[SciPy-dev] Possible Error in Kendall's Tau (scipy.stats.stats.kendalltau)

Wed Mar 18 09:19:38 EDT 2009

Hello,

On Wed, 2009-03-18 at 13:11 +0100, Sturla Molden wrote:
> So it seems Hollander & Wolfe and Minitab says 0.67, whereas Numerical 
> Receipes says 1.0. Intuitively a vector correlation should be exactly 
> correlated with itself, but I am inclined to trust Hollander & Wolfe 
> more than Numerical Receipes.

Ah, I was under the impression you already checked Hollander & Wolfe.
Anyway, it seems my initial interpretation was right then. Repeating the
formula here (augmented) for future reference:

Kendall's tau-b (tie handling):
-------------------------------
Given two rankings R1 and R2, Kendall's tau-b is calculated by:
        t = (P - Q) / SQRT((P + Q + T) * (P + Q + U))
where P is the number of concordant pairs, Q the number of discordant
pairs, T the number of ties in R1 and U the number of ties in R2.
[Ties are always counted regardless of whether they occur for the same
pair in R1 and R2 or different pairs]
-------------------------------

Some tests I ran today with the R implementation of Kendall's Tau(-a)
and the original implementation in SciPy.stats.stats (Kendall's Tau-b)
seem to suggests that if we do NOT count ties on the same pair (the
current situation in SciPy.stats.stats) effectively Kendall's Tau-b
gives the same outcomes as Kendall's Tau-a for about 36 test cases.

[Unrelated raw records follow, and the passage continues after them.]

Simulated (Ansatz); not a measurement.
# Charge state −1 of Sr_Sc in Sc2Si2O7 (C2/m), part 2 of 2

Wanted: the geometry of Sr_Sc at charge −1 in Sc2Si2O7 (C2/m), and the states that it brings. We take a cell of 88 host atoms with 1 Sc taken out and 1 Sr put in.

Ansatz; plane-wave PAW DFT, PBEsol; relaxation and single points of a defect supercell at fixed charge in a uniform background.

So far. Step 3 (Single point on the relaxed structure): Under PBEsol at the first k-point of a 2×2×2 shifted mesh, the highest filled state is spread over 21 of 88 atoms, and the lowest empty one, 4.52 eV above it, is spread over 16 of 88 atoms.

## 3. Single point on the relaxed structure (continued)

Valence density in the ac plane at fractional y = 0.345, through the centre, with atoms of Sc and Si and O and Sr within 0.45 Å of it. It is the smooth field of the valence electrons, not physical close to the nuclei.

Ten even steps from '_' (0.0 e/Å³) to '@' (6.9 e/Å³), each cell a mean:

This seems to suggest that Kendall's Tau-b (tie correction) in SciPy as
it is behaves like Kendall's Tau-a (no tie correction), possibly because
of leaving out ties on identical pairs in T and U above.

I unfortunately do not have the time to mathematically prove (or
disprove) the equivalence of Kendall's Tau-a and the current SciPy
implementation right now, but I thought I'd be useful to mention these
test results.

-- 
With kind regards,

Almer S. Tigelaar
University of Twente